In comparison, the country has built up roughly $8 billion in owed interest and principal since it halted its bond payments, according to Reuters.
The country is now in a desperate search for funds. It recently managed to garner a $500 million credit line from Banco De Desarrollo De América Latina, the Latin American development bank, in order to "mitigate risks" and contribute to "regional economic stability." However, the loan was strongly opposed by some of the multilateral lender's member countries, including Argentina, Colombia and Brazil, and reportedly only squeaked through after some countries were convinced to abstain instead of actively voting against it.

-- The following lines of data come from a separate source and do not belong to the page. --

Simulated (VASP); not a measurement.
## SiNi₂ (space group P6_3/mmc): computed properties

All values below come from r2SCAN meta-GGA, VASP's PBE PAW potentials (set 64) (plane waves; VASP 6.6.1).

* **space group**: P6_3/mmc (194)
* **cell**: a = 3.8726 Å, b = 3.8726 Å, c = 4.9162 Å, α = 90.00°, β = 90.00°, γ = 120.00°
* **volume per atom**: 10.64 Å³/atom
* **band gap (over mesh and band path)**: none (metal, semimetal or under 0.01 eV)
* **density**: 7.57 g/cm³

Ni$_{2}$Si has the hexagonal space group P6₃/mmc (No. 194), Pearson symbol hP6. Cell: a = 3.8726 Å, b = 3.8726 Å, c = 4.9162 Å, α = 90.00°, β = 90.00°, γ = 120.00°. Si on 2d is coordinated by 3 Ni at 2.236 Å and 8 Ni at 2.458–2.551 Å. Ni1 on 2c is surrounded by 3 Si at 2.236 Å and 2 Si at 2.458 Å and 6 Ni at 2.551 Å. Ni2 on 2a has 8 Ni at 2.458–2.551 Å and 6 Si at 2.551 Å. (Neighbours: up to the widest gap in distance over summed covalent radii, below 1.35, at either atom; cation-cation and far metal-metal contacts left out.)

The Venezuelan government reportedly is also eyeing the repatriation of $550 million in gold from the Bank of England and is seeking financial support from Russia.
Venezuela is "turning over every stone" in its search for cash, Hans Humes, the CEO of New York-based investment adviser Greylock Capital, said in an interview. But the "current situation is unsustainable," he added.
Bondholders strike
As result, Humes, who is a member of one Venezuelan bondholder committee, said that investors holding billions of dollars in defaulted Venezuelan debt, and those impacted by Venezuelan expropriation, are now looking to target any valuable assets they can find in order to recoup their investments. The creditors are considering launching a "coordinated action," he said.
"There is going to be international competition for those assets," the executive added, noting that Chinese and Russian creditors already "are moving to lock some of them down."
With the country in dire straits, investor litigation aimed at chasing down Venezuelan assets will prove to be "a torturous process," Mitu Gulati, a debt restructuring specialist and professor at Duke University, said.
"They have one asset (oil), which has to be sold overseas to get income, which means it is highly vulnerable," Gulati said.
Even as its economy disintegrates, Venezuela continues to sit on a massive and valuable oil reserve — the world's largest according to the U.S. Energy Information Administration — estimated to be worth up to US$800 billion at current prices.
"In the long run, you have a liquidity crisis but you don't have a solvency crisis, because Venezuela has enough wealth under the ground to pay off all this debt," Dallen of Caracas Capital said,
However, Venezuela's deteriorated infrastructure would need an investment of $10 billion or more to be capable of extracting the resource, he noted. With the country's current financial situation, combined with U.S. sanctions against Maduro's social dictatorship, such an investment likely will remain out reach under the current government.
"Your best hope, as an investor, is regime change," Dallen said. "If there is, it will be like the Gold Rush was in the 1800s in America."
PDVSA and Venezuela's economic ministry did not respond to S&P Global Market Intelligence's requests for comment.